From cf78b76bd74c8fb58a8e96cfbc25650be96113f7 Mon Sep 17 00:00:00 2001
From: guanguan <guanxuewei2@huawei.com>
Date: Tue, 22 Jul 2025 10:05:20 +0800
Subject: [PATCH 1/2] add K value

---
 .../linear_parallel_operation.cpp             | 45 ++++++++++++++++---
 1 file changed, 40 insertions(+), 5 deletions(-)
diff --git a/src/ops_infer/linear_parallel/linear_parallel_operation.cpp b/src/ops_infer/linear_parallel/linear_parallel_operation.cpp
index 95eabcfc..9e33f915 100644
--- a/src/ops_infer/linear_parallel/linear_parallel_operation.cpp
+++ b/src/ops_infer/linear_parallel/linear_parallel_operation.cpp
@@ -35,6 +35,7 @@ static const uint32_t IN_TENSOR_DIM_NUM = 2;
 static const uint32_t RESIDUAL_TENSOR_INDEX_3 = 3;
 static const uint32_t RESIDUAL_TENSOR_INDEX_4 = 4;
 static const uint32_t MAX_OUTPUT_SIZE = 204800;
+static const uint32_t MAX_K = 24000;
 
 static bool AllToAllvcAllGatherGmmOutTensorCheck(const SVector<TensorDesc> &inTensorDescs,
                                                  const TensorDesc &outTensorDesc, const std::string &logPrefix)
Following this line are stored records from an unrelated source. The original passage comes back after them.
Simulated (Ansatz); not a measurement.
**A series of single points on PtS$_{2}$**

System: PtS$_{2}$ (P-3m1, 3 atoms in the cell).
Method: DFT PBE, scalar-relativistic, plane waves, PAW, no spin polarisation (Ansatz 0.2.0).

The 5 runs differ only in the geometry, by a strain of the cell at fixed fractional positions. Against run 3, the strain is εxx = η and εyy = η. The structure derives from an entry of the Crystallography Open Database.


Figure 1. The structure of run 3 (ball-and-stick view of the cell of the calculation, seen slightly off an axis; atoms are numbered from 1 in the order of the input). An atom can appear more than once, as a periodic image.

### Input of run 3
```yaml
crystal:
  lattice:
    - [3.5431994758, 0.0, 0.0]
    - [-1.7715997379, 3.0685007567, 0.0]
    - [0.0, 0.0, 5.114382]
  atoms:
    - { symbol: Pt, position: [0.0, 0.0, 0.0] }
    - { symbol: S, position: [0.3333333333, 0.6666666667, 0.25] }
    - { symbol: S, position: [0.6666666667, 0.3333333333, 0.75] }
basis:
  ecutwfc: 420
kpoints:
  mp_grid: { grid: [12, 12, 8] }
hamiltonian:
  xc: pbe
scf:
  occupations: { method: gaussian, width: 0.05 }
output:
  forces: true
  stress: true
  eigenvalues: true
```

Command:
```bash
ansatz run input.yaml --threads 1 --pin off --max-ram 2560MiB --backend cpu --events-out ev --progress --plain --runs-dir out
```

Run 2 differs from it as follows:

@@ -67,9 +68,11 @@ bool CheckType(const infer::LinearParallelParam &opParam, Status &isOK)
     }
     if (opParam.quantType == atb::infer::LinearParallelParam::QuantType::QUANT_TYPE_PER_TOKEN &&
         opParam.type != atb::infer::LinearParallelParam::ParallelType::ALLTOALLVC_ALL_GATHER_GMM &&
-        opParam.type != atb::infer::LinearParallelParam::ParallelType::GMM_REDUCE_SCATTER_ALLTOALLVC) {
-        ATB_LOG(ERROR) << "LinearParallel backend lcoc only ALLTOALLVC_ALL_GATHER_GMM and "
-                       << "GMM_REDUCE_SCATTER_ALLTOALLVC support quantType[QUANT_TYPE_PER_TOKEN]";
+        opParam.type != atb::infer::LinearParallelParam::ParallelType::GMM_REDUCE_SCATTER_ALLTOALLVC &&
+        opParam.type != atb::infer::LinearParallelParam::ParallelType::LINEAR_ALL_REDUCE) {
+        ATB_LOG(ERROR) << "When LinearParallel backend is lcoc, "
+                       << "only ALLTOALLVC_ALL_GATHER_GMM, GMM_REDUCE_SCATTER_ALLTOALLVC and LINEAR_ALL_REDUCE"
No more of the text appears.